Profit Engine


Customer acquisition, retention and AI-driven banking

are not abstract concepts.

They are measurable financial outcomes.


The question is not whether the model works.

The question is how much it generates.


Revenue, Cost, Profit, Sustainability


What must be clearly demonstrated for credibility is how the statement on the homepage is constructed:

USD 6,7+ million / 1000 micro / year profit


This level of profit is only possible

if the bank controls client operations — not just transactions.


Revenue side

The foundation of the revenue is extreme scalability.

From a horizontal perspective, the system can target approximately 33 million micro-businesses in the EU, and ~400 million globally.

From a vertical perspective, we have identified 12 revenue-generating points per client.
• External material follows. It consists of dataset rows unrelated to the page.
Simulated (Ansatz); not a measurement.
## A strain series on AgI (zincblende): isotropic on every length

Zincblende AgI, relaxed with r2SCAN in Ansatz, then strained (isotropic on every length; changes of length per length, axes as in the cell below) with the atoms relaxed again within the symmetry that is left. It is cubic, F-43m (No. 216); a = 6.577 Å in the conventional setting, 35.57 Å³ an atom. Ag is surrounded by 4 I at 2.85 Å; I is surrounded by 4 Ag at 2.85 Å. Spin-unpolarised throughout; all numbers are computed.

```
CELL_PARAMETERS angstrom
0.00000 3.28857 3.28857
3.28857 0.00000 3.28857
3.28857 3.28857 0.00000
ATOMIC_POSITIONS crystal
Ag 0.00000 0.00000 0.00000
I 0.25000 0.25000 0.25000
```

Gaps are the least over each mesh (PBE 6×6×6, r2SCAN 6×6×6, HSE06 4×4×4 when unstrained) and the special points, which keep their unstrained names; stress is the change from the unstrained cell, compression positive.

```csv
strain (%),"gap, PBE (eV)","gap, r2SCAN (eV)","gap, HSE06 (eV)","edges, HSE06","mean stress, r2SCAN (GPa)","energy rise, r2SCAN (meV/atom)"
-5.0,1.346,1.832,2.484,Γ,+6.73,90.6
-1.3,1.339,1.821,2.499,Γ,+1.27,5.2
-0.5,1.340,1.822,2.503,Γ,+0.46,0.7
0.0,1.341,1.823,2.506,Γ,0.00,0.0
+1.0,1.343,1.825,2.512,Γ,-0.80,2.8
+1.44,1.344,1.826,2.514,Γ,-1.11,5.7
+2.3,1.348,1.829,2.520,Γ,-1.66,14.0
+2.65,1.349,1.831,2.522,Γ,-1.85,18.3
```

These revenue streams exist

because the bank is embedded in the client’s operation


Out of these:

  • the first revenue source is based on measured, factual data
  • the second is based on market-based estimation from comparable solutions

At the same time, there is no exact data for additional effects such as:

  • the value of data asset growth
  • faster and more accurate lending
  • cross-selling revenues
  • reputational improvement
  • marketing efficiency

These represent further upside, but are not included in the core calculation.


Factual baseline and rule-of-thumb

At 1000 micro-business clients, assuming:

  • USD ~320,000 annual revenue per business

the core banking revenue is approximately:

→ USD ~ 2960 / client / year


This results in:

→ USD ~296,000 / year core banking revenue (1000 clients)


This is the baseline — before operational control is introduced.


Our assumptions

If the client receives the system free from the bank, price sensitivity decreases, therefore higher banking fees are accepted.

Fee-based banking revenues represent approximately 64% of total banking revenue, while the remaining 36% is driven by BUBOR-related income. The 30% pricing uplift applies only to this 64% fee-based portion, as BUBOR-related income is yield-driven and not subject to pricing adjustments.

A 30% increase in banking fees results in:

→ USD ~568,000 additional annual revenue (per 1000 clients)


Retention enables pricing power.


Marketplace revenues

Since the bank provides the sales channels (webshop, ordering applications, digital interfaces), it can charge commission on transactions generated through them.


Acquisition happens through value.

Monetization happens through usage.


This is the same model used by platforms such as:

Fizz, eMAG, Amazon, eBay, Foodora, Wolt.

These typically operate with 5–15% commission levels.


We estimate marketplace revenues based on the assumption that:

  • 10% of the client’s turnover flows through these channels
  • the bank charges a 10% commission

For a micro client with USD 320,000 annual revenue:

  • 10% = USD 32,000
  • 10% commission = USD 3,200

In a more conservative scenario:

→ USD 320,000 / client / year


At 1000 clients, this results in:
→ USD 3,200 million annual marketplace revenue


Conclusion of the profit calculation

  • USD 2,96 million core banking revenue
  • USD 0,568 million additional revenue from increased pricing
  • USD 3,2 million marketplace revenue

→ Total: ~ USD 6,7 billion / year / 1000 micro clients

This means that the statement on the homepage is achievable using only two revenue sources.


All additional revenue streams are upside.


Cost structure

To evaluate profitability, cost must also be considered.

With Ordware, costs approach zero.


Cloud-native architecture removes cost barriers to scale.


The cost structure is designed so that:

  • if the bank captures the value
  • the bank bears the operating cost

At the same time, due to the technology, these costs remain minimal.


Entry cost and business model

The model is:

B2B2B White-Label Core License + Royalty


With the license, the bank receives a system that is already:

  • developed
  • tested
  • proven

Therefore:

  • no development cost
  • no development time
  • minimal risk

Execution risk is eliminated.


The royalty applies to revenue streams that were previously inaccessible to the bank, such as marketplace commissions.


For example, when a customer purchases a product (e.g. food through the application), the bank earns a 3–10% commission, from which Ordware receives a share.


Operating cost

Due to the All-in-One-All-in architecture:

  • further development cost is minimal
  • customization cost is minimal
  • support requirement is negligible

Measured data shows:

  • ~9 minutes support / month / 10 clients

System usage:

  • • ~5–10 MB data / day / client

→ operating cost approaches zero


Profitability

As a result:
→ Revenue ≈ Profit


This is only possible because the system operates as infrastructure — not software.


Sustainability

Sustainability is built into the model.

The client receives massive value, but cannot take the system with them.


Therefore:
→ long-term retention is ensured


Retention is structural.

Revenue is recurring.
Growth is compounding.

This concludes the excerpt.